July 11, 2014
Tuesday, December 3, 2013

A Berni confidant takes over Security

María Cecilia Rodríguez, a 46-year-old political scientist, is the newly-appointed Security minister.
By Luciana Bertoia
Herald Staff

In another reshuffle, María Cecilia Rodríguez is surprisingly appointed to replace Puricelli

In another surprise Cabinet reshuffle, María Cecilia Rodríguez was yesterday appointed as President Cristina Fernández de Kirchner’s Security Minister to replace Arturo Puricelli, who stepped down from the post he had only recently taken.

Rodríguez’s designation appears to consolidate her second-in-command, Security Secretary Sergio Berni, as the country’s security czar, who has managed to survive repeated ministerial shifts while staying put in his number-two slot.

Although some say that Rodríguez, a 46-year-old political scientist, is not experienced enough to deal with this sensitive area, human rights organizations celebrated her appointment as she could bring a more socially minded approach to policies to fight crime, mainly due to her academic record as well as her experience in office.

Yesterday’s was the second change the Ministry has undergone in six months. In June, Fernández de Kirchner decided to replace Nilda Garré, who became the Argentine ambassador to the Organization of American States (OAS), with former defence minister Arturo Puricelli. Garré’s replacement was seen by human rights groups as someone with a worrying tendency to confuse the areas of defence and security.

No reasons for his resignation were given yesterday and it was not clear if he decided to leave his post yesterday or on Friday, when he met the President at the Olivos residence. Fernández de Kirchner first met with Puricelli and, in a separate meeting, talked to Berni.

As far as is known, Berni was confirmed in his position and will retain as much power as before. The media presented Cecilia Rodríguez as a person on good terms with her powerful subordinate. They met when both served at the Social Development Ministry headed by Alicia Kirchner, the president’s sister-in-law. Sources confirmed that information.

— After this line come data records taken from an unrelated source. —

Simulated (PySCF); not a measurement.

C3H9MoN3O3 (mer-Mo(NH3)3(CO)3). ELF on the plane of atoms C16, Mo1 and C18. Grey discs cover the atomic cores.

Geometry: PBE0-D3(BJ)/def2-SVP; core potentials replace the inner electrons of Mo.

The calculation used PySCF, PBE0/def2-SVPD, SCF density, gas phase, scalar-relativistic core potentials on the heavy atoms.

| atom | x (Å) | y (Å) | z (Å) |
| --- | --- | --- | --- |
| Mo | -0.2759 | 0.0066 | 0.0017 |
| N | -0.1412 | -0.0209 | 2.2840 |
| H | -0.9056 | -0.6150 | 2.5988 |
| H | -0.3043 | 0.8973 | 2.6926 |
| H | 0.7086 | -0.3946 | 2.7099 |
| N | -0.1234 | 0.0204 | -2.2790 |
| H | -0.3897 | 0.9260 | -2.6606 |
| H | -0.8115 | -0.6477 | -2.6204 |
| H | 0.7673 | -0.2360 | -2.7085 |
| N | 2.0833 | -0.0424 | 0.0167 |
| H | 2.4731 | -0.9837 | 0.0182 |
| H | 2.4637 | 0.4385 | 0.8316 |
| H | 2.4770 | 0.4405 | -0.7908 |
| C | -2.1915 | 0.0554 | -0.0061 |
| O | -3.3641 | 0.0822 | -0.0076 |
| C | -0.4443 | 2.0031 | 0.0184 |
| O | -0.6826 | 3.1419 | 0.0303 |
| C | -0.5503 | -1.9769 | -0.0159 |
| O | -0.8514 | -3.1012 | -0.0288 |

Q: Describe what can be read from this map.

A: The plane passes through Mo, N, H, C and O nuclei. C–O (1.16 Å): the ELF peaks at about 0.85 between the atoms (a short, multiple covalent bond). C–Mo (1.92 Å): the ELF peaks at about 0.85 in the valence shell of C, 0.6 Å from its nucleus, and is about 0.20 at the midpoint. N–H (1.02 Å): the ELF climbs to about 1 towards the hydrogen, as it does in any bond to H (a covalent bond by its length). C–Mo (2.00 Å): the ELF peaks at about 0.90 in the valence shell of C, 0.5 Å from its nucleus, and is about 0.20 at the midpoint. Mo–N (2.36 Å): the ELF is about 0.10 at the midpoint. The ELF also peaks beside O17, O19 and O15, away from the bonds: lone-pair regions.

Some claim Rodríguez was an activist in the Kirchnerite youth organization La Cámpora and others say she was a member of the youth organization Kolina, led by Alicia Kirchner. But that information could not be confirmed.

An unexpected change

Yesterday afternoon, the presidential spokesman, Alfredo Scoccimarro, appeared to announce that Puricelli had resigned and that Fernández de Kirchner had chosen Rodríguez to replace him. Tomorrow at 7pm, Rodríguez will be sworn in as the new Security minister along with Father Juan Carlos Molina, who on Friday was appointed as the head of the Sedronar anti-drug agency.

Rodríguez has a low profile but her work was praised by her former boss, Defence Minister Agustín Rossi, and by the President.

In August, after the explosion in a Rosario building, the president travelled to Santa Fe province. There she met Rodríguez, who was Rossi’s co-ordinator for Emergencies.

“An expert as few are,” Fernández de Kirchner wrote in her Twitter account after their encounter.

“She has all the necessary skills for such a responsibility,” Rossi yesterday said in a press statement. Rossi, who appointed her to the Emergencies area when he arrived at the Defence Ministry, said that during the six months they worked together, she had been able to come up with solutions to all the problems she came across.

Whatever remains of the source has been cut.